The transaction will be financed through a combination of cash on hand, available credit facilities and committed financing.
Netflix and Warner Bros. Discovery have revised the terms of their definitive merger agreement, converting Netflix’s pending acquisition of Warner Bros. Discovery into an all-cash transaction. The updated structure is designed to simplify the deal, increase certainty for Warner Bros. Discovery shareholders, and accelerate the timeline toward a shareholder vote.
Under the amended agreement, the transaction remains valued at $27.75 per Warner Bros. Discovery share, unchanged from the original terms. In addition to the cash consideration, shareholders will also receive the added value of shares in Discovery Global following its planned separation from Warner Bros. Discovery. Netflix said the acquisition will be funded through a mix of cash on hand, existing credit facilities, and committed financing.

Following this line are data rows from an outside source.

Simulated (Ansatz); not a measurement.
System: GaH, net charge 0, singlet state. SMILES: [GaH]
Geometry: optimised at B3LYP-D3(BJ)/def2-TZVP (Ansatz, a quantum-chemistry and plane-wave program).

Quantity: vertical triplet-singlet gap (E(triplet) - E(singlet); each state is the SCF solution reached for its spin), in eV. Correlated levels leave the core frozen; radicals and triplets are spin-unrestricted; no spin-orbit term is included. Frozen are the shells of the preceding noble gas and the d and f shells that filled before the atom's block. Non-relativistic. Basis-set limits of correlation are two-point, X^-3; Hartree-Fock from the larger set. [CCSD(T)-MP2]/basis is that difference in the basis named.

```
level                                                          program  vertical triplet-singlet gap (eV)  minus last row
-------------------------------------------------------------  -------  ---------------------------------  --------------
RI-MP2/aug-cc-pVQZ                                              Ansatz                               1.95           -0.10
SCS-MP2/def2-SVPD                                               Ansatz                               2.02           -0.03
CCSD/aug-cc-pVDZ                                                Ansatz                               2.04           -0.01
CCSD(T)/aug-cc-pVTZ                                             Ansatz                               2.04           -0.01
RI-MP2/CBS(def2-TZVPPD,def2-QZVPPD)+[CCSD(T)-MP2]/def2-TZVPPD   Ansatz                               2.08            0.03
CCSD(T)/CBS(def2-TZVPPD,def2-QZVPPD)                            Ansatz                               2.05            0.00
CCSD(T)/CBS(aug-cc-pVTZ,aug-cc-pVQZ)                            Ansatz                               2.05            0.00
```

The shift to an all-cash structure removes market-related uncertainty around valuation and is expected to speed up the approval process. Warner Bros. Discovery anticipates that shareholders will be able to vote on the transaction by April 2026, supported by the filing of a preliminary proxy statement with the US Securities and Exchange Commission. Netflix said its strong cash flow supports the revised structure while allowing it to maintain balance sheet flexibility and pursue future strategic priorities.
David Zaslav, President and CEO of Warner Bros. Discovery, said: “Today’s revised merger agreement brings us even closer to combining two of the greatest storytelling companies in the world and with it even more people enjoying the entertainment they love to watch the most. By coming together with Netflix, we will combine the stories Warner Bros. has told that have captured the world’s attention for more than a century and ensure audiences continue to enjoy them for generations to come.”
Ted Sarandos, co-CEO of Netflix, added: “The WBD Board continues to support and unanimously recommend our transaction, and we are confident that it will deliver the best outcome for stockholders, consumers, creators and the broader entertainment community. Our revised all-cash agreement will enable an expedited timeline to a stockholder vote and provide greater financial certainty at $27.75 per share in cash, plus the value from the planned separation of Discovery Global. Together, Netflix and Warner Bros. will deliver broader choice and greater value to audiences worldwide, enhancing access to world-class television and film both at home and in theaters. The acquisition will also significantly expand US production capacity and investment in original programming, driving job creation and long-term industry growth.”
Greg Peters, co-CEO of Netflix, stated: “Over the last decade, when much of the entertainment industry has contracted, Netflix has grown and invested tremendously in the business of film and television in the US and abroad. This transaction will further fuel that growth and investment. By amending our agreement today, we are underscoring what we have believed all along: not only does our transaction provide superior stockholder value, it is also fundamentally pro-consumer, pro-innovation, pro-creator and pro-growth. Our revised all-cash agreement demonstrates our commitment to the transaction with Warner Bros. and provides WBD stockholders with an accelerated process and the financial certainty of cash consideration, while maintaining our commitment to a healthy balance sheet and our solid investment grade ratings. We will continue to work closely with WBD to successfully complete the transaction as we remain focused on our mission to entertain the world and, together, define the next century of storytelling.”
Samuel A. Di Piazza, Jr., Chair of the Warner Bros. Discovery Board of Directors, commented: “Our amended agreement with Netflix is a testament to the Board’s unrelenting focus on representing and advancing our stockholders’ interests. By transitioning to all-cash consideration, we can now deliver the incredible value of our combination with Netflix at even greater levels of certainty, while providing our stockholders the opportunity to participate in management’s strategic plans to realize the value of Discovery Global’s iconic brands and global reach. We look forward to continuing to engage with our investors about the compelling benefits of the transaction as we progress toward our stockholder vote on an accelerated timeline.”
As previously announced, Warner Bros. Discovery plans to separate Warner Bros. and Discovery Global into two publicly traded companies, a process expected to be completed within six to nine months and prior to the closing of the Netflix transaction. The amended all-cash deal has been unanimously approved by the boards of both companies and remains subject to regulatory approvals, Warner Bros. Discovery shareholder approval, completion of the Discovery Global separation, and other customary closing conditions.
Both companies have submitted filings under the Hart-Scott-Rodino Act and are engaging with competition authorities in the United States and Europe. Netflix and Warner Bros. Discovery said they will continue working closely with regulators and stakeholders, with the transaction still expected to close within 12 to 18 months from the date of the original merger agreement.